Thanks for this.
Re the already exposed to.. it's a criteria of the standard:
"Insurance risk is the risk the entity accepts from the policyholder. This means the entity must accept, from the policyholder, a risk to which the policyholder was already exposed. Any new risk created by the contract for the entity or the policyholder is not insurance risk."
The standard is unhelpfully silent on what that actually means.
A net research example though of new risk (and therefore not insurance risk):
- Situation: A company adopts a remote work model for its employees and purchases insurance to cover the risk of mental health issues (like stress, anxiety, or burnout) caused by remote working.

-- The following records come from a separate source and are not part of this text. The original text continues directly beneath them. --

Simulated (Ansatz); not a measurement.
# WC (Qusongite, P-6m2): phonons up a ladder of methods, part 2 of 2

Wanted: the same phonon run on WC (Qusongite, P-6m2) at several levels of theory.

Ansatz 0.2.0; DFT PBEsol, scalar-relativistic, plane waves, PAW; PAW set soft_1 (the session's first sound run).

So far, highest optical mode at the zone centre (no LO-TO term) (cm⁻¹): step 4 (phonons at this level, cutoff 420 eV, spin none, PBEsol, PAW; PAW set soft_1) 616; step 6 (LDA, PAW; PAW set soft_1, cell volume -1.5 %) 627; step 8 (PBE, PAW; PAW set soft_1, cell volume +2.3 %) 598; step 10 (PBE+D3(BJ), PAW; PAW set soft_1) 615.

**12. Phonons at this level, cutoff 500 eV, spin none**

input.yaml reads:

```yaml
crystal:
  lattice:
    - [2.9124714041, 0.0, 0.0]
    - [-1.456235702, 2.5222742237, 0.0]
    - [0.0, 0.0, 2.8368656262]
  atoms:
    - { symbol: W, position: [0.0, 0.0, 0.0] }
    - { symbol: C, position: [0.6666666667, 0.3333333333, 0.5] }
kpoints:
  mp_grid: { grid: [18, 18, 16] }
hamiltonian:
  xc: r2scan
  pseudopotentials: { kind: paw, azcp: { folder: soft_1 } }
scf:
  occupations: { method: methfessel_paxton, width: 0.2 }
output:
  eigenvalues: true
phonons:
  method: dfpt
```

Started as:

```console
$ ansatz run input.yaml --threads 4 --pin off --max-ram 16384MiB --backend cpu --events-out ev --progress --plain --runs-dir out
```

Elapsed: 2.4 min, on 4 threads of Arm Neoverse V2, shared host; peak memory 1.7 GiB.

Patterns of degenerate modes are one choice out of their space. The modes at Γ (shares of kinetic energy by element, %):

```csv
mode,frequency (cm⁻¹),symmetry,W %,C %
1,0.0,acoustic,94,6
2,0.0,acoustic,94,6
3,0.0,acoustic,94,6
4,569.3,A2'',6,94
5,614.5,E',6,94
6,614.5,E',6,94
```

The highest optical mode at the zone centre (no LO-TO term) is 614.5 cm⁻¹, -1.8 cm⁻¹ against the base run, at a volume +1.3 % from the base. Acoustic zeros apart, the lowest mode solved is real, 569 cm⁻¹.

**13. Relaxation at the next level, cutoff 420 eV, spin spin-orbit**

- New Risk Created: The insurance contract introduces a new risk related to the mental health impact of remote work. Employees were not previously exposed to these specific risks, and the employer now assumes the liability for workplace stress resulting from the remote work setup.
This sounds similar to the indemnities we issue because it's the appointment that creates the risk for the director and we've issued an agreement as part of the appointment to pick up the tab for any liabilities they're now exposed to. But I suppose you can contrast that with an insurance policy for travelling aboard - the risk doesn't exist until you've decided to travel abroad, yet that type of policy would meet the criteria for being caught by the standard.
The prohibition on "new risk" is meant to prevent speculation with the contract. That is,
the contract itself shouldn't create financial risk that doesn't exist without the contract. One of the (many) abuses of COLI/BOLI is "janitor policies", where a low-level employee who does something of small financial value would be insured for an exorbitant amount. Imagine if a company were to take out a $10,000,000 life policy on an elderly office cleaner. This isn't really insurance; the coverage is so large compared to the amount of potential financial harm from losing the cleaner's services that it is reasonable to doubt the "insurance" nature of the contract. This is really speculation. The contract is in place so that company will get a tax-exempt windfall when the person dies.
In your example, employees are subject to risks of burnout from remote work regardless of whether their employer has insurance to cover that risk. It isn't the insurance contract that creates the risk of burnout. It only transfers the risk of such loss to the insurer. As long as the contract doesn't provide the company with so great a payoff that the company sees a material gain if the employee burns out and claims under the contract, the contract isn't speculating. The fact that it's covering a risk that the company had previously accepted rather than transferred isn't what the prohibition is meant to stop.
The indemnities we issue are also in-house - they're not taken out using insurance companies, and we don't charge any premiums for them, so I think there's maybe an argument there as well that they're a form of self-insurance - in which case would take them out of the scope as well.
That may be your best argument to scope them out of IFRS 17. But the countervailing argument is that this "self-insurance" coverage is part of the insured's overall compensation, and the implied premium would be the fair value of the coverage, roughly the amount an external insurer would charge to cover a similarly-situated insured. (Thank you, Internal Revenue Service.) Does the UK have a similar "implied compensation" law?
Have you considered bringing in an IFoA-credentialled actuary on this? I'm not qualified for UK actuarial practice, just US practice. If you're self-insuring, an IFoA actuary with casualty/general insurance experience could review the sufficiency of whatever contingent provisions you've set aside, or recommend changes to improve everyone's situation. Just a suggestion.
How does US GAAP define 'significant insurance risk'? IFRS mandates a contract by contract basis rather than applying a blanket materiality level. Given that we don't charge premiums, all of them are significant by default on a purely financial basis. Does US GAAP allow the factoring in of the probability of the future event happening in deciding whether or not it's significant? All our indemnities are remote contingent liabilities with low probabilities.
US GAAP is vague on that point as well. Most P&C coverages are short-term coverages for US GAAP (ASC 944-20-05-13), since they renew at least annually and can adjust the premium or cancel with each renewal. They're designed to cover the claim costs with current premiums. For long-term contracts, ASC 944-20-15-21 requires transfer of more than a nominal amount of risk, with "nominal" defined as "of insignificant amount or remote possibility". But there aren't bright-line amounts required by US GAAP; it's left to actuarial judgment. Plus, low probabilities can become substantial risks if the are potentially severe enough. (Thank you, US tort lawyers.)